Morgan v. U.S.

Decision Date18 March 2003
Docket NumberNo. 01-55471.,01-55471.
PartiesGreg Allan MORGAN, Plaintiff-Appellant, v. UNITED STATES of America; William Cohen, Former Secretary of Defense; United States Air Force; Richard Reynolds, General; Edward De Iulio, Colonel; Neil Rader, Colonel; C. Eric Broughton, Master Sergeant; Kenneth Erichsen, Master Sergeant; Eric Goodson, Airman, Defendants-Appellees.
CourtU.S. Court of Appeals — Ninth Circuit

Melbourne B. Weddle and Sue Ann Howard, Law Offices of Melbourne B. Weddle, Santa Barbara, CA, for the appellant.
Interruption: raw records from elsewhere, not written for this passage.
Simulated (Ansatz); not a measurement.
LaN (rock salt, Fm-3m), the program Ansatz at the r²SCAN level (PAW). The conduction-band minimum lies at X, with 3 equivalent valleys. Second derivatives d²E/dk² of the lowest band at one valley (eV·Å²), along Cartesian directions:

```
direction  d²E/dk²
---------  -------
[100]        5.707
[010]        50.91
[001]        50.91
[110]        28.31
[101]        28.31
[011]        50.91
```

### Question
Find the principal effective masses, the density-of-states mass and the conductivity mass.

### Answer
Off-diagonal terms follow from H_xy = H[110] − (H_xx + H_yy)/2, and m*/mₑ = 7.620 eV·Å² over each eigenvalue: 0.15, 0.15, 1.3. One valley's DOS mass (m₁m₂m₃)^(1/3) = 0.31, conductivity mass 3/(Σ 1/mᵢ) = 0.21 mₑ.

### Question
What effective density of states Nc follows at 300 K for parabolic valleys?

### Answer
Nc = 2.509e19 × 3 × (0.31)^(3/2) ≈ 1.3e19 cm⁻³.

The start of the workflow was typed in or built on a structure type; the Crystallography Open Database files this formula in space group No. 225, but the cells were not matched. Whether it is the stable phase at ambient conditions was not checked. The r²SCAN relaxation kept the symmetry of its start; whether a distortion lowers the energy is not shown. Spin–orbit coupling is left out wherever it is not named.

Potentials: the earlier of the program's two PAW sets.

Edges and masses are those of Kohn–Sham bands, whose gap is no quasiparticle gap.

Leon W. Weidman, John E. Nordin II, and Sara R. Robinson, United States Attorney's Office, for the appellee.

Appeal from the United States District Court for the Central District of California; Ronald S.W. Lew, District Judge, Presiding. D.C. No. CV-00-5221-RSWL.

Before T.G. NELSON, PAEZ, and TALLMAN, Circuit Judges.

OPINION

TALLMAN, Circuit Judge.

As a matter of first impression in this Circuit, we must decide when a search conducted at the entry gate to a military base is reasonable. Because such installations often warn of the possibility of search as a condition to entry, a warrantless search of a person seeking to enter a military base may be deemed reasonable based on the implied consent of the person searched. We remand to the district court to allow the development of a more complete factual record to determine whether implied consent was present here.

Greg Morgan was a civilian air traffic controller employed by the Federal Aviation Administration ("FAA") on Edwards Air Force Base (the "Base") in Kern County, California. Morgan alleges that on May 16, 1999, federal officers violated Morgan's Fourth Amendment rights when they conducted a suspicionless search of his vehicle at the entry gate to the Base. Morgan brought a Bivens claim, which the district court dismissed pursuant to Fed.R.Civ.P. 12(b)(6). The district court based its dismissal on the closed nature of the active military Base,1 but Morgan's Complaint contains no allegations as to the status of the installation. We hold that the district court could not dismiss Morgan's Bivens claim on the record then before it. We remand Morgan's claim so that the trial court may properly consider on a fully developed factual record whether he impliedly consented to the search. We affirm in a separately filed memorandum disposition the district court's rulings dismissing all other claims brought by Morgan.2

I

Morgan's Complaint alleges the following facts, which we regard as true making all reasonable inferences in favor of Morgan. See Zimmerman v. City of Oakland, 255 F.3d 734, 737 (9th Cir.2001). Morgan is a civilian employed by the FAA at the Base. He drove his wife's 1998 Jeep Cherokee to work on the morning of May 16, 1999. As was occasionally required, Morgan displayed his FAA identification badge at the entry gate to the Base. Instead of allowing Morgan to continue through the entry gate, however, Airman Eric Goodson, a Base security officer, instructed Morgan to stop his car on the side of the road. Morgan complied. Reading from a script on a clipboard, Goodson informed Morgan that he wished to search Morgan's vehicle and asked Morgan if he would consent to a vehicle search. Morgan refused, explaining that he did not want to be late for work.

Two other officers, Master Sergeants C. Eric Broughton and Kenneth Erichsen, then conferred with Goodson at the rear of Morgan's car. Broughton asked for Morgan's vehicle registration, driver's license, and insurance papers. All three officers then returned to the rear of the vehicle. Morgan concluded that he was going to be late for work. He got out of his car and walked toward the guard shack to telephone his employer. Broughton ordered Morgan to get back in his vehicle. Morgan asked if he was under arrest, to which Broughton responded, "No." Broughton then yelled, "Cover me." Erichsen and Goodson grasped the handles of their firearms, and Broughton handcuffed Morgan.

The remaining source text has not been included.